Electric Assist Unicycle Build

Show off your E-bike creation here.
pwbset   1 MW

1 MW
Posts: 1580
Joined: Apr 23 2008 8:29pm
Location: Montana

Re: Electric Assist Uniycle Build

Post by pwbset » Jun 10 2010 12:30pm

justin_le wrote:It was a really strange experience, like riding through a viscous fluid where the harder you worked the more resistance you faced.
:lol: Sounds like when I shorted/melted my plug brake and was pedaling hard going down a 15% slope. So weird! :D

Brilliant work! Keep us posted as things progress!

katou   10 kW

10 kW
Posts: 791
Joined: Jul 22 2009 7:52am
Location: Toronto

Re: Electric Assist Uniycle Build

Post by katou » Jun 10 2010 4:42pm

What do you think of Focus Designs SBU?

http://focusdesigns.com/media/

The are not using a hubmotor, I wonder why?

Katou

User avatar
justin_le   10 MW

10 MW
Posts: 2239
Joined: May 28 2007 3:27am
Location: Vancouver
Contact:

Re: Electric Assist Uniycle Build

Post by justin_le » Jun 13 2010 3:14am

katou wrote:What do you think of Focus Designs SBU?

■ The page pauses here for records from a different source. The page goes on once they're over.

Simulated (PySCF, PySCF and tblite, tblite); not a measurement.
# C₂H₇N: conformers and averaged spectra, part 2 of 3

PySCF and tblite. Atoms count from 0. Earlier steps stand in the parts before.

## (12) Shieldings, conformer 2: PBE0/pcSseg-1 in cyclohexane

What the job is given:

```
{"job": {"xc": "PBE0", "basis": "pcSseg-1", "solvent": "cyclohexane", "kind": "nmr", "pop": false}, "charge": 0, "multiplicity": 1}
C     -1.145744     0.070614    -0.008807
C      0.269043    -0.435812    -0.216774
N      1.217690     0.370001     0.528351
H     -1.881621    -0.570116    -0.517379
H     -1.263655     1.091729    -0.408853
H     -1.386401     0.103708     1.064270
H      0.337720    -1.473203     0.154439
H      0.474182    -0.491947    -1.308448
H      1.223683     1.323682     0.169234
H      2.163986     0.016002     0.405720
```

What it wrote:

http://focusdesigns.com/media/
I got to try one for the first time shortly after the Maker Faire when a bunch of unicyclists in the area met up. It was pretty fun to ride in its own way, and fairly light weight. Since you don't have the side to side swagger that pedalling provides there isn't as much opportunity to correct your side to side stability by twisting. So turning and going backwards were both much harder than on a regular uni.
The are not using a hubmotor, I wonder why?
Katou
They're using a one of these common style of scooter motors:
Image

which are both cheaper and lighter than a hub motor, and combined with the large chain ratio also capable of providing plenty of torque on the wheel which is needed for the self balancing. So from a production standpoint it makes sense. The SBU is also made using a stock unicycle frame and slightly modified unicycle wheel, and you could actually knock the pegs off it and install cranks and try to make a pedal version. If someone has one and wants to try this, I would be very curious to hear their experience.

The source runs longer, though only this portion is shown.